Out of the shadows
Album covers don’t always say much about the music inside. But Danielle French, who moved to Reno from Canada this month, was very deliberate in everything she chose for Shadows, her newly released album. A black-and-white pinhole photograph of French standing before a whirling disc covers the front. It looks like a UFO, but the shot is actually of an amusement park swing ride, taken with a very slow exposure. Smudges lurk around the corner where people were walking by—shadows and ghosts. A negative of the same image is on the back. So there you have it, black and white, positive and negative, spirit world and human one—all elements of the lyrics and music inside.
Just a few days after her arrival in town, the 34-year-old singer-songwriter sits in a bright floral polyester dress and sips iced coffee. “The album deals with the shadow self, or the psyche, and the higher self, that’s your spirit,” she says. “Those things both kept coming out.”
French describes her music as “Tori Amos meets Tom Waits.” Her soft, soothing voice has nothing to do with the latter. But the freak show carnival world so often inhabited by Waits has a strong presence here, as does Waits’ proclivity to throw a microphone on things like the sound of a creaking chair. But French’s music is her own, and with Shadows, her ethereal voice mixes with the grungy, confusing elements of earthly living. The album seems to be about someone lost in an unknown land, where madness lurks around each corner, tugging at her, yet she’s still being led to her own path, where things will begin to make sense. It’s like a story—one in which the characters dance drunken waltzes and play drinking glasses, singing saws, musette accordions and violas.
French actually made a short film to the music of one of the album’s best tracks, “Avalon,” and she hopes to do the same with all the songs. “Avalon” opens with an almost industrial sound, like she’s singing inside a clock that’s ticking with stomps and handclaps. “Time to Kill” is also a lot of fun. With its pumping tuba, accordion and “drunken babbling” (listed as such on the liner notes), it’s like something you’d hear in a Tim Burton film. French bemoans the fact that she can’t boast much to Americans about the addition of guitarist Martin Tielli of the Rheostatics on her album, but she assures us he’s one of the most highly respected musicians in Canada.
While several musicians play on Shadows, French’s live shows are generally just her and her guitar. It will be interesting to hear how these layered songs sound in their simpler form. “I wish I could have a band more often,” says French. “It’s nice to have that energy flow. But there’s something to be said about stripping it down to the bone.”

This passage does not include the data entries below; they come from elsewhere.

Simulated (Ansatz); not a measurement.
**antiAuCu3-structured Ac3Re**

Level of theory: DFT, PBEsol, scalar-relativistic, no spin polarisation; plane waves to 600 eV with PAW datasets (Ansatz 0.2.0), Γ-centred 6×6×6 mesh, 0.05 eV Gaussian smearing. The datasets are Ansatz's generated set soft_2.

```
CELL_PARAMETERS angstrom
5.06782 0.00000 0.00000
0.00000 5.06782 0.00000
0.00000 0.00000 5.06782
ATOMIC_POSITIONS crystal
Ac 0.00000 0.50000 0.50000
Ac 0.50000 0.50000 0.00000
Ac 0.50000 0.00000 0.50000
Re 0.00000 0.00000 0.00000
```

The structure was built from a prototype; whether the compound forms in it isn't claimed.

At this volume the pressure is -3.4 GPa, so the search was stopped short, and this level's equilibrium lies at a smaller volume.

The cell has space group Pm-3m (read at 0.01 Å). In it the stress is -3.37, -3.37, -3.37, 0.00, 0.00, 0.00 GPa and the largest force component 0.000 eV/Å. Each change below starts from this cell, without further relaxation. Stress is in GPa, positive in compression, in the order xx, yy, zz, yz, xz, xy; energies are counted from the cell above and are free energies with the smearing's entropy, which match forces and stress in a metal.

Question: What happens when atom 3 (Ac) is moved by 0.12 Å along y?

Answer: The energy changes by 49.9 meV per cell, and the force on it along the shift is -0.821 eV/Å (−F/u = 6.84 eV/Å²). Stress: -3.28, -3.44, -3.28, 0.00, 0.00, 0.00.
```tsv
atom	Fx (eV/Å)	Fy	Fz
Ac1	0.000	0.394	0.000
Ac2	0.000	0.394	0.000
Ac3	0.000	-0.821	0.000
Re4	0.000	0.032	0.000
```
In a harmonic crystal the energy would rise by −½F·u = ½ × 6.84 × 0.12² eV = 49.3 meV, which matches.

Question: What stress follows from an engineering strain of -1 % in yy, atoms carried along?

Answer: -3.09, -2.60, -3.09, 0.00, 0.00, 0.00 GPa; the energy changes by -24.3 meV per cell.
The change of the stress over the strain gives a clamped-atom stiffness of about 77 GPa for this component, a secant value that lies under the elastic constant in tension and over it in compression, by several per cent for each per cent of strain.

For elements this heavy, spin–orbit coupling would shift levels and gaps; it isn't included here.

French grew up in Calgary but has been touring in Reno since 1998. She says people were incredibly welcoming to her here, and Reno became the “home in her heart.” Going mostly on faith and intuition, she decided to move here. Recently, she’s been having dreams about death and birth, closing one part of her life and opening another. “But I feel like I’m doing my purpose,” she says. “I can’t say where I’m supposed to go; that’s up to the universe. But life’s too short not to do what your heart wants to do.”